In the above situation with a large black and white bird occupying a good portion of the frame it is imperative to figure out the correct exposure in advance by doing a histogram check: make sure that you have data well into the rightmost box of the histogram without any blinkies on the bird’s head. Work in manual mode and go darker or lighter as needed by adjust either the shutter speed or the aperture. Once you determine the correct exposure set it and forget it until the light changes. You do not need to worry about how much black and how much white occupies the frame. You do not need to worry about the background tonality. You have determined the correct exposure for the bright whites and that exposure will remains correct as long as the light does not change. Your exposure will not be thrown off if there is more black in the frame one moment and more white the next. To learn exposure theory study the chapter on exposure in the original The Art of Bird Photography; it is the great strength of a book that has sold more than 35,000 copies and laid the foundation for many of today’s great bird photographers.
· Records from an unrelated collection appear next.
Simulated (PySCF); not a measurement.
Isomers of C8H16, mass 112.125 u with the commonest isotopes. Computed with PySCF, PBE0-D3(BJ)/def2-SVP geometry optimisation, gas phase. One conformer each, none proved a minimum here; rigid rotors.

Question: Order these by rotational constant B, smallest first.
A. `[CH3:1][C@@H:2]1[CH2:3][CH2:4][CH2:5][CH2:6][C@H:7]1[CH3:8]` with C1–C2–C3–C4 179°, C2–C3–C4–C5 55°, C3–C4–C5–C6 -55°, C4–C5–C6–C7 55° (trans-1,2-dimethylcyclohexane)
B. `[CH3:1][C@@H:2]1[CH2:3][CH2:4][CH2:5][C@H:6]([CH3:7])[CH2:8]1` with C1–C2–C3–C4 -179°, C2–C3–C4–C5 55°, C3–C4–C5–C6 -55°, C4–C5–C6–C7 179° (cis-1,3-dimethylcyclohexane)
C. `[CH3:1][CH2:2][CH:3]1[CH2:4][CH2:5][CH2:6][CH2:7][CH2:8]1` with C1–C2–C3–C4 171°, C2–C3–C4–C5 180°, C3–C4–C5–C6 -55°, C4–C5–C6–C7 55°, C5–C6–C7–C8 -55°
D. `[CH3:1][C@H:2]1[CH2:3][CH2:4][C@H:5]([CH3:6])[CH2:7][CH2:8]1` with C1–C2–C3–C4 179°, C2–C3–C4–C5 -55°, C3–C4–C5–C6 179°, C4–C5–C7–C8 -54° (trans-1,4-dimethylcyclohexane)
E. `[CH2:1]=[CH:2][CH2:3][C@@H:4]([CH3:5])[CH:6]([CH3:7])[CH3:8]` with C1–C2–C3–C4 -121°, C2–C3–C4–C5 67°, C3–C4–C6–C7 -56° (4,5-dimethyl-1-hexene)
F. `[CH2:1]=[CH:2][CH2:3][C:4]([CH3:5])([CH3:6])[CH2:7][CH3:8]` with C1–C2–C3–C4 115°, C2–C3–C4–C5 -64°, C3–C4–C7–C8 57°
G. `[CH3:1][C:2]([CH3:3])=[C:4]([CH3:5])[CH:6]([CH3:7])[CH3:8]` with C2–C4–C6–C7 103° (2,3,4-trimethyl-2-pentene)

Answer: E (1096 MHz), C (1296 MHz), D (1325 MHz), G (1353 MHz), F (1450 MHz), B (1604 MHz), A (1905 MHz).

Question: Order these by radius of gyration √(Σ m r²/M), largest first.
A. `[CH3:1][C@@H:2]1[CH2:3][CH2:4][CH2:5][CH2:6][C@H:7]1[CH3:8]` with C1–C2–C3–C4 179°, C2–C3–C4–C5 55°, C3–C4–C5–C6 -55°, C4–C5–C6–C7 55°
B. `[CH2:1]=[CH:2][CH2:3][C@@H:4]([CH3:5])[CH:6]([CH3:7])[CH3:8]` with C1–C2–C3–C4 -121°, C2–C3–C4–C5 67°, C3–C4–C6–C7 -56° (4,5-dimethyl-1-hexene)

Working in Manual Mode Re-visited: April, 2016

Though I still work in other exposure modes on occasion, and made 100% of my Kolmanskop images in Av mode, I have, for the past few years, been working in Manual Mode most of the time. Today I’d say that I work in Manual mode about 85% of the time, Av mode about 10% of the time, Tv about 4% of the time (when creating pleasing blurs), and Program mode (when working a family party with flash, and very rarely when using fill flash for songbirds) about 1% of the time.

If you are scared of working in Manual mode–many folks are for no reason at all–you need to study the info below and learn to become competent in it.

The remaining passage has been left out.